National Paperclip Day on May 29th each year celebrates a small but unusually useful invention. Yes, even the paperclip has its own day of honor. The day celebrates the well-known piece of curved wire that keeps our papers together and helps us stay organized.
- While many may have claimed earlier invention of the paperclip, according to the Early Office Museum, Samuel B. Fay received the first patent for a “bent wire paper clip” in the United States in 1867.
- The original intention of Fay’s clip was to attach tickets to fabric. However, U.S. patent 64,088 recognized that it could also be used to attach papers together.
- As many as 50 others received patents for similar designs prior to 1899. One other notable name receiving a patent for his paperclip design in the United States was Erlman J. Wright in 1877. At that time, he advertised his clip for use in fastening newspapers.
- The Gem paperclip, which was most likely in production in Britain in the early 1870s by The Gem Manufacturing Company, was never patented. It is the most common type of wire paper clip and is still in use today.
- It was introduced to the United States around 1892 and in 1904, Cushman & Denison registered a trademark for the “Gem” name in connection with paper clips. Paperclips are still sometimes called Gem clips.
- Paperclips are not just for holding papers together. There are many other things that you can do with them!
- Replace a zipper tab
- Unclog a spray bottle
- Unclog a single-serve coffee maker
- Hem holder
- Emergency hooks for broken necklaces
- Early in WWII, Norwegians were particularly persistent in their development of symbols. The paper clip represented “sticking together” for a time until the Nazis caught on and banned the wearing of paper clips.
- According to a March 5, 1941, Provo, Utah newspaper article (The Daily Herald), the Norwegians switched to new symbols as quickly as the bans could be issued.
- In 1998, a group of middle school students led by language arts teacher Sandra Roberts and associate principal David Smith began a project through a Holocaust education class. The voluntary after-school class, Whitwell Middle School principal Linda Hooper’s idea, would be the foundation for developing tolerance and diversity.

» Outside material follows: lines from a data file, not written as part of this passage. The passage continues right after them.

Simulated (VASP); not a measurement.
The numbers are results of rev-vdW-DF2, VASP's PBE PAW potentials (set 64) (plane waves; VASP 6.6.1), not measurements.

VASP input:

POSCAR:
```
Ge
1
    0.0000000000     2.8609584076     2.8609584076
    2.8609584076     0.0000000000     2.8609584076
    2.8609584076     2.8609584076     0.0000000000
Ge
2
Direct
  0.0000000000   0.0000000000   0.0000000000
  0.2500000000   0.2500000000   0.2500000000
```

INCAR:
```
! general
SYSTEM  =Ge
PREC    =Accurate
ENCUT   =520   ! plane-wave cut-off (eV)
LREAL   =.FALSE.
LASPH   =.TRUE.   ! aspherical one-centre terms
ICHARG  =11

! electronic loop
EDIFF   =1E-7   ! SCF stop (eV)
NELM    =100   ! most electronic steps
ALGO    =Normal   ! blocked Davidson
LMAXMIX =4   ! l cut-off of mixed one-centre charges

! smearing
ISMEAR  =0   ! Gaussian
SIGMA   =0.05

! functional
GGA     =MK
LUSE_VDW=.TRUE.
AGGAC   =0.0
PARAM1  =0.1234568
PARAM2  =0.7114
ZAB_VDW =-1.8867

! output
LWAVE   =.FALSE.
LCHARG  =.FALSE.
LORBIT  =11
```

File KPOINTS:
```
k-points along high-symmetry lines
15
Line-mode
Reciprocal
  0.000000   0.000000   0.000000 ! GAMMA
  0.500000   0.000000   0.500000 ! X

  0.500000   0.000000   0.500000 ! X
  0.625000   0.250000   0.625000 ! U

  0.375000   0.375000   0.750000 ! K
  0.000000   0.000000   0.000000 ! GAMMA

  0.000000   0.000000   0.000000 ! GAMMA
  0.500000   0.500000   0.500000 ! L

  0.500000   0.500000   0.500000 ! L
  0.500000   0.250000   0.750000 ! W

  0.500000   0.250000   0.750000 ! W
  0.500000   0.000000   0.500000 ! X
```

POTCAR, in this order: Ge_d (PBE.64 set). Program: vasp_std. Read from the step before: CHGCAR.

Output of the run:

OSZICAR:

- There have been 65 different types of paper clips identified by the Early Office Museum and listed on their website. From the first patent in 1867, to the Vee-Clip first marketed in 1966, to an unidentified Serbian clip from 2008, the clips vary vastly in design, shape and size.
- The one paper clip that has withstood the test of time is the Gem Paper Clip (introduced in 1892). Its design is considered to be “perfect”, and it has even been featured in a Museum of Modern Art Exhibit.
- American consumers purchase some 11 million paper clips a year. This astounding figure amounts to about 35 paper clips per person in the United States.